Zulip Chat Archive

Stream: general

Topic: eq.rec with dependent types

Winston Yin (Jun 20 2022 at 22:11):

I'm having some trouble using rw on goals that involve many dependent types. I have (omitting some for clarity):

ι : Type*
V : ι → Type*
f : Π i : ι, V i →ₗ[k] V i
n : ι → Type*
b : Π i : ι, basis (n i) k (V i)
x y : n
h : x.1 = y.1

I've gotten to a point where the goal is:

eq.rec (⇑((b y.1).repr) (⇑(f y.1) (⇑(b y.1) y.2))) _ = ⇑((b x.1).repr) (⇑(f x.1) (⇑(b x.1) (cast _ y.2)))

The underscore on the LHS is a proof of y.1 = x.1. How can I finish such a goal?

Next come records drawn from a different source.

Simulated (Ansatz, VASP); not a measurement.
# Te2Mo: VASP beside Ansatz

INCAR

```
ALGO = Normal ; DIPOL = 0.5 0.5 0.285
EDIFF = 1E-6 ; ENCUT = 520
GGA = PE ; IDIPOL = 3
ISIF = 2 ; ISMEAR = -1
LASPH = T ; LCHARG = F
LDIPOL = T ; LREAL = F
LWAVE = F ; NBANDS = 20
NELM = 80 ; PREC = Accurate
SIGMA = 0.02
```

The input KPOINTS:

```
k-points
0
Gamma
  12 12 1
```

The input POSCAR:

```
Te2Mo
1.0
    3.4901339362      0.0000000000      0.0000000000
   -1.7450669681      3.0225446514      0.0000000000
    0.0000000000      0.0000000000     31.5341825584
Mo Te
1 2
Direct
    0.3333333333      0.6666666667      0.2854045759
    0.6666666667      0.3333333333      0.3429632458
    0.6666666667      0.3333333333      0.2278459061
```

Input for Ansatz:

rw h throws motive is not type correct. After I add a further hypothesis hn : n x.1 = n y.1 and use simp_rw h, it is still unable to simplify the expression further.

Eric Wieser (Jun 20 2022 at 22:17):

Can you give a mwe?

Eric Wieser (Jun 20 2022 at 22:17):

x y : n feels like nonsense there given n : ι → Type*

Winston Yin (Jun 20 2022 at 22:18):

Eric Wieser said:

x y : n feels like nonsense there given n : ι → Type*

Fixed. Those should be Sigmas

Eric Wieser (Jun 20 2022 at 22:18):

cases x, cases y, dsimp only at *, subst h might help

Winston Yin (Jun 20 2022 at 22:21):

That works! Could you explain the heuristic behind this?

Eric Wieser (Jun 20 2022 at 22:21):

You want to get your equalities to have a single variable on one side, so that you can use subst (aka cases h)

Winston Yin (Jun 20 2022 at 22:22):

Also I am not familiar with dsimp or at *

Eric Wieser (Jun 20 2022 at 22:22):

dsimp only at * turns annoying (sigma.mk x y).fst goals into x

Eric Wieser (Jun 20 2022 at 22:23):

at * does it at all the hypotheses

Winston Yin (Jun 20 2022 at 22:25):

I see. Basically Lean can't substitute x.1 = y.1 but can substitute x_fst = y_fst once I've cases-ed on x, y

Winston Yin (Jun 20 2022 at 22:26):

Thanks a lot.

Kyle Miller (Jun 20 2022 at 22:27):

tactic#dsimp is a like tactic#simp but only uses simp lemmas that are definitionally true (so it's as if you did a sequence of change tactics). https://leanprover-community.github.io/extras/simp.html mentions dsimp

Kyle Miller (Jun 20 2022 at 22:27):

Something else that can be helpful is using tactic#generalize to turn certain expressions into variables so you can subst them

Kyle Miller (Jun 20 2022 at 22:28):

Yet another thing that can be helpful is stepping back and wondering how you got into this eq.rec business anyway :wink:

Winston Yin (Jun 20 2022 at 22:29):

I'm doing my best to avoid proving things about dfinsupp because scary things happen when I try.

Reid Barton (Jun 20 2022 at 22:47):

Kyle Miller said:

Yet another thing that can be helpful is stepping back and wondering how you got into this eq.rec business anyway :wink:

For example, it might have been better to do this cases x, cases y, subst h business before eq.rec appeared

Last updated: Dec 20 2023 at 11:08 UTC